Saturday, January 30, 2010

Runtime type feedback in Factor

I realized today that, thanks to all the great machinery that Slava Pestov has built, Factor already has everything needed to support feedback-directed optimizations. To demonstrate this, I implemented a simple version of type feedback. The whole thing is less than 30 lines of code. It could definitely use a bit of improvement, but in a simple benchmark, I recorded a speedup of more than two times compared to the purely statically optimized version.

The idea underlying runtime type feedback is that we can produce specialized versions of code based on the types it is used with. For example, if we consider a word like append. On each iteration of the main loop, it calls a method on one of the two inputs to read from the input sequence. It also calls a method on the output to write to it. In general, none of these types are known until the program runs. However, if we know that the inputs are both arrays, then the output will also be an array and all of these method calls can be inlined using the static analysis of the compiler's propagation pass. This makes the program run significantly faster.

The existing hints mechanism capitalizes on this. Hints make it possible to declare, "this word is likely to be called with the following input from the following classes". With this declaration, the compiler can make a few specialized versions of a word annotated with hints, one for each predicted combination of classes. When the word gets called, it does a series of type checks to choose which version to use, based on the types of the arguments. If none of the types match, it calls the default version.

The problem with this is that you have to declare, in advance, what types you expect to come up. Sometimes, you don't really know what types to expect until the program runs. This is where runtime type feedback comes in. In this system, while the program runs, the language runtime collects profile information about what types words are being called with. If a word is called with a particular type enough times, then hints are added to the word to make it specialized on that type. The word is recompiled with these hints, and future calls to the word have access to this specialized version.

When I first heard about type feedback, it sounded really hard to implement. But it turns out, because Factor already has the hints mechanism and supports runtime redefinition of words, that type feedback is easy. All I did was use a hashtable to store the frequencies of types that a word was called with, and add hints based on this.

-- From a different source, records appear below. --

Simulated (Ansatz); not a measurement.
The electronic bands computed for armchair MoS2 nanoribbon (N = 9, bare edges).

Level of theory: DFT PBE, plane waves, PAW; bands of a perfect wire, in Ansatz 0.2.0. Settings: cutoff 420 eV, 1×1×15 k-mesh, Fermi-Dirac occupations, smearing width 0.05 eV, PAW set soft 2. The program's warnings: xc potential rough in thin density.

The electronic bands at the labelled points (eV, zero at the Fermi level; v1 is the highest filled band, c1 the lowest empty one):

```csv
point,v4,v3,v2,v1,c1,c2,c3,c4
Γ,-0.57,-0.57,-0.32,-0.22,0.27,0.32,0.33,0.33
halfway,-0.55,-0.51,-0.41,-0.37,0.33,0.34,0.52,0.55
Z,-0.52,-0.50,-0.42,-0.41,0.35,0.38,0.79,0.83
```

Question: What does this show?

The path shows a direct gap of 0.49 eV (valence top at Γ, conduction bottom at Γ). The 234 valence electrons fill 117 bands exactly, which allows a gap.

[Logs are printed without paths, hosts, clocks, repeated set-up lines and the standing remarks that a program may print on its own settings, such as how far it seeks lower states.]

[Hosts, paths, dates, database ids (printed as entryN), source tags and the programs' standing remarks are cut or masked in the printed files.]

There are some disadvantages to this approach. The first is that the compiler must be packaged with any program that wants to use type feedback at runtime. This takes up memory at runtime and makes the program take longer to start up because of the bigger executable. Additionally, any runtime optimization makes programs run slower at the beginning. The system has a certain degree of "warmup time" where it is not running at full speed because runtime optimizations have not yet been applied. An extreme case of this is in a full just-in-time (JIT) compiler, where all compilation takes place at runtime, and the program is initially running in an interpreter or something similar. This would not be quite as big of an issue here, where runtime type feedback is added to an ahead-of-time (AOT) compiler, but it's still a problem.

My implementation of type feedback is far from perfect, and should be considered a proof of concept at this point. It won't be included as a default feature of Factor any time soon. First, the code that performs profiling might be faster if this code were written in a lower-level style. On some benchmarks, the cost of profiling in this implementation outweighs the benefits of the type feedback. Second, the way I use hints is pretty inefficient. I add a hint and then recompile the entire word with all the hints. So if n type combinations are added, then it spends O(n2) time compiling, where it should have only spent O(n) time. Third, hints are not implemented as well as they could be in terms of runtime performance. A better implementation, based on multimethods, would probably improve the performance of type feedback. Finally, the Factor compiler itself isn't as fast as it could be. Compilation speed matters much more in the presence of runtime compilation than for AOT compilation, so this hasn't been the top priority so far.

Despite these flaws, runtime type feedback, even implemented naively, creates a significant speedup. It seems like dynamic optimizations have a significant benefit for dynamically typed, object-oriented languages like Factor, that static optimizations alone can't completely match.